June 5, 2007
FRANCIS S. ELDREDGE, PLAINTIFF-RESPONDENT,
MICHAEL SKELLY AND PAULA SKELLY, DEFENDANTS-APPELLANTS.
On appeal from the Superior Court of New Jersey, Chancery Division, Camden County, C-193-05.
NOT FOR PUBLICATION WITHOUT THE APPROVAL OF THE APPELLATE DIVISION
Argued May 16, 2007
Before Judges Cuff and Winkelstein.
In this dispute over the terms of the transfer of real property from plaintiff Francis S. Eldredge to defendants Michael Skelly and Paula Skelly, defendants appeal from the court's August 18, 2006 order granting plaintiff's motion for summary judgment, requiring defendants to pay plaintiff monetary damages plus counsel fees. We reverse.

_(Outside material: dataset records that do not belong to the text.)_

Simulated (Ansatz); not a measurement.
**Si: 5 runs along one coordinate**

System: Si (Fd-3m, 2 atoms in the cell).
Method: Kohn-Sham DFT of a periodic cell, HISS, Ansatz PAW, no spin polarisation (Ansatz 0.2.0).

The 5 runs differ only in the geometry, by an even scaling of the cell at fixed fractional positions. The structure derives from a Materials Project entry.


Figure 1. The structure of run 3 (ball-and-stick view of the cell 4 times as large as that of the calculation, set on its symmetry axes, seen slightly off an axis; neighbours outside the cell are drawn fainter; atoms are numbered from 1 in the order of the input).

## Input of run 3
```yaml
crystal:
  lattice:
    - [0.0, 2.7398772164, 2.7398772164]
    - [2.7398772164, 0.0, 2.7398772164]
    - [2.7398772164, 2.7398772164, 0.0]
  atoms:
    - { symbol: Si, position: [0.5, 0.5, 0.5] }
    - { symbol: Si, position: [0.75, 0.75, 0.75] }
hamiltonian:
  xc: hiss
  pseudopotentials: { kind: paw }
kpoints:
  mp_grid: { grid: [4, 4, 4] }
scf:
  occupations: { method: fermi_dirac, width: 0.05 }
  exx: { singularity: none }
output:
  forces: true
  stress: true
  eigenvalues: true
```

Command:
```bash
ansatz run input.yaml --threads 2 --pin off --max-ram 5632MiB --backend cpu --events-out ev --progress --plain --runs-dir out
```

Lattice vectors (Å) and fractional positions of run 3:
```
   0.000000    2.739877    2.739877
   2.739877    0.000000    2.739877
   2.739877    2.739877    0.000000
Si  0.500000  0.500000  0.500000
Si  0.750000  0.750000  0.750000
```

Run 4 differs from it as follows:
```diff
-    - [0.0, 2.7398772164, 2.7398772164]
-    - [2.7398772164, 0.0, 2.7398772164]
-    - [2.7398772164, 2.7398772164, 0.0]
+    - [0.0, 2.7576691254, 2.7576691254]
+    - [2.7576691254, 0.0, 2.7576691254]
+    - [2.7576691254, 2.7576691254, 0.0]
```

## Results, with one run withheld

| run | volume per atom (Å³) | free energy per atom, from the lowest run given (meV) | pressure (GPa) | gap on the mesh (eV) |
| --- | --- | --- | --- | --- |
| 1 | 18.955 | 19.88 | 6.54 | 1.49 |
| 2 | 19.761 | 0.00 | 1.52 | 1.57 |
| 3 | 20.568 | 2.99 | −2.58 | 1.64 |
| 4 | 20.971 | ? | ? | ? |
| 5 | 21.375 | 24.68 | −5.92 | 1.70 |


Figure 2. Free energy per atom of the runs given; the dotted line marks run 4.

Plaintiff owned a single-family home located at 1234 Chew Road in Waterford Township. Defendant Paula Skelly is his step-granddaughter, and Michael Skelly is her husband. Plaintiff listed the property for sale in an agreement dated February 12, 2005. He executed an addendum to the listing agreement on February 16, 2005. That addendum said:
This is to clarify the commission agreement made between Francis Eldredge and . . . Century 21 Reilly Realtors. Century 21 Reilly Realtors will only collect a commission and transaction fee of 1% of the sale price of the home if Francis Eldredge obtains the buyer for the above property. This agreement is subject to immediate family or acquaintances listed below. . . . [emphasis added.]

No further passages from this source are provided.